On his experience of having visited the 'Celluar Jail' in Andaman, Annamalai said that he realized that solitary confinement and forcing a person away from his loved ones would do. He also read out a page from the book, that carried the vision that Savarkar had for Independent India (India of Savarkar’s dreams). 


It referred to a democratic state that was home to different religions, where people of all sects and races lived in equality and there was no domination or deprivation of rights, and people had to discharge their common obligation to the state and how 'Hindustan’ would extend from Indus to the seas. It also makes a mention of a country that was self-reliant in food, clothes, shelter, and defence, it emphasized on a Foreign policy of neutrality and peaceful and powerful centralized state of Hindustan. 


Referring to Savarkar’s plea for release from the his over two-peace long arrest and torture by the British, Annamalai said that even Gandhi and Dr. Ambedkar had supported the cause of Savarkar’s release and pardon. 


Touching upon how Savarkar was maliciously framed for Gandhi's assassination, Sampath refers to how Dr. Ambdekar had shared his sympathy for Savarkar’s plight. Quoting Ambedkar’s lawyer on the trial of Savarkar in the Gandhi assassination case, the author said, “It’s a fixed match and the highest power ordered to fix him,” (a blatant reference to India’s first Prime Minister Jawaharlal Nehru). However, it was also added that leaders after Nehru, including Indira Gandhi had publicly praised Savarkar. 


On the lesser-known program that was orchestrated by the Congress party after Gandhi's assassination, the author said that Gandhi’s killers’ community names were leaked out deliberately. Several thousand Marathi Brahmins (spread across Bombay, Pune, Nagpur, Belgaum etc) were either killed or forced to flee their homes forever. 

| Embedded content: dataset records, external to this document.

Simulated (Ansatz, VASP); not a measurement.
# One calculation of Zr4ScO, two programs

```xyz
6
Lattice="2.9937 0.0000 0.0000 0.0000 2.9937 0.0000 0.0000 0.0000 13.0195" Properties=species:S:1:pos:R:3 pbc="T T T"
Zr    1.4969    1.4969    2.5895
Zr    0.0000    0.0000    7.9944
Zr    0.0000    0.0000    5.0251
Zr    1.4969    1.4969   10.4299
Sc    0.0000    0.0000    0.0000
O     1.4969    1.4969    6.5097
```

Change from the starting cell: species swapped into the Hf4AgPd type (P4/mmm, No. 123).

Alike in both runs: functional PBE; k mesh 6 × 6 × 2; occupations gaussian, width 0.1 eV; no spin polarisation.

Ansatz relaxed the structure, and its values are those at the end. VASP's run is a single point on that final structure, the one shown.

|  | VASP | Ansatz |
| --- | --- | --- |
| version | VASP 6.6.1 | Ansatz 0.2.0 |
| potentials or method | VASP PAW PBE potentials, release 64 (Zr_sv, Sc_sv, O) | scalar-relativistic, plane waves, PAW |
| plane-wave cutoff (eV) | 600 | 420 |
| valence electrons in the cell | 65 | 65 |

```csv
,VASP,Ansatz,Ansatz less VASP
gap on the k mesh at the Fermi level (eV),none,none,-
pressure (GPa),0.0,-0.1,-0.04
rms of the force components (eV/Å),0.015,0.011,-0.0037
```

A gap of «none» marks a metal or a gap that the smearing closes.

Dr.Sampath said that history was a means of recounting horrors of the past and healing the wounds and ensuring that these crimes are committed again. He said that, had the then powers punished the perpetrators of the riots in 1948(against Maharashtrian Brahmins), the 1984 riots(against Sikhs) would not have happened. He connects the unfortunate and gruesome pogrom of Marathi Brahmins after Mahatma Gandhi's assassination to the Sikh program after Indira Gandhi's Assassination, both the massacres which were perpetrated by the Congress party and its functionaries. After having spent a decade writing on fine arts and tracing the life and times of Savarkar, Dr. Vikram Sampath also dropped a hint about his upcoming biographies of Chatrapati Shivaji Maharaj and Tipu Sultan.